Cloud Key Management Service (Cloud KMS) allows you to create, import, and manage cryptographic keys and perform cryptographic operations in a single centralized cloud service. You can use these keys and perform these operations by using Cloud KMS directly, by using Cloud HSM or Cloud External Key Manager, or by using Customer-Managed Encryption Keys (CMEK) integrations within other Google Cloud services.
With Cloud KMS you are the ultimate custodian of your data, you can manage cryptographic keys in the cloud in the same ways you do on-premises, and you have a provable and monitorable root of trust over your data.
What will we learn in the Lab ?
In this lab we’ll learn how to use some advanced features of Google Cloud Security and Privacy APIs, including:
- Setting up a secure Cloud Storage bucket
- Managing keys and encrypted data using Key Management Service
- Viewing Cloud Storage audit logs
We’ll take abridged data from the Enron Corpus, encrypt it, and load it into Cloud Storage.
What we’ll learn
- How to encrypt data and manage encryption keys using Key Management Service (KMS).
What we’ll use
- Cloud Storage.
- Cloud SDK.
Create a Cloud Storage bucket
In order to store the data for this lab you need to create your own Cloud Storage bucket.

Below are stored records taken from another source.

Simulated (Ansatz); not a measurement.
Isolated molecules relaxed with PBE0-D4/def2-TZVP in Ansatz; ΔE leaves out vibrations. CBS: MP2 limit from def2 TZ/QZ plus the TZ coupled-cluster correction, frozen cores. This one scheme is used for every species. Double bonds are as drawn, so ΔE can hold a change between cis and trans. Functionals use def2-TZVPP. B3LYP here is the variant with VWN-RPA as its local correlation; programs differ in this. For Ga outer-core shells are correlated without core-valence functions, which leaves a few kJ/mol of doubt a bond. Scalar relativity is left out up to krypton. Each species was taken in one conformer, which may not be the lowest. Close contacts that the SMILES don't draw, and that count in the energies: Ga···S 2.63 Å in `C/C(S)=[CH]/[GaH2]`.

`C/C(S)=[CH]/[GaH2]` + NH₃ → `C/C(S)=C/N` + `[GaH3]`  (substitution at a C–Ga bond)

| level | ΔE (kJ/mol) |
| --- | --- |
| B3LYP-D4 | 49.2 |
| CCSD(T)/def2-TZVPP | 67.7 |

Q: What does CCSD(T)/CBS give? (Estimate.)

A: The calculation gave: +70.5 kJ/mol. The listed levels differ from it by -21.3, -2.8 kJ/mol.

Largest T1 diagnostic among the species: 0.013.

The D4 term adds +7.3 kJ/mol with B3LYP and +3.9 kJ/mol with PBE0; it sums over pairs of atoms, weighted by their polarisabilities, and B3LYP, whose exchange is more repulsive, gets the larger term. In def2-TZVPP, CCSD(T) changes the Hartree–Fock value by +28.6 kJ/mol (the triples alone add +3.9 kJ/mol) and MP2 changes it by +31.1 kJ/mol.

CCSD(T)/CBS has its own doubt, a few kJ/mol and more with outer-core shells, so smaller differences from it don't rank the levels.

Pick a name for your Cloud Storage bucket, such as <YOUR_NAME>_enron_corpus
. For more information on naming buckets, see the Cloud Storage bucket naming guidelines. Run the following command in Cloud Shell to set a variable to your bucket name:
BUCKET_NAME=<YOUR_NAME>_enron_corpus
Now create the bucket by running the following command:
gsutil mb gs://${BUCKET_NAME}

Running this command should also help to verify that you’ve got the gsutil
command line client set up correctly, authentication is working, and you have write access to the cloud project you’re operating under.
After your bucket has been created, move on to the next step to download the Enron Corpus.
Check out the data
The Enron Corpus is a large database of over 600,000 emails generated by 158 employees of the Enron Corporation. This data has been copied to the Cloud Storage bucket gs://enron_emails/
.
Download one of the source files locally so that you can see what it looks like by running:
gsutil cp gs://enron_emails/allen-p/inbox/1. .
Now tail
the downloaded file to verify the email text is there:
tail 1.
You should receive the following output:
Attached is the Delta position for 1/18, 1/31, 6/20, 7/16, 9/24
<< File: west_delta_pos.xls >>
Let me know if you have any questions.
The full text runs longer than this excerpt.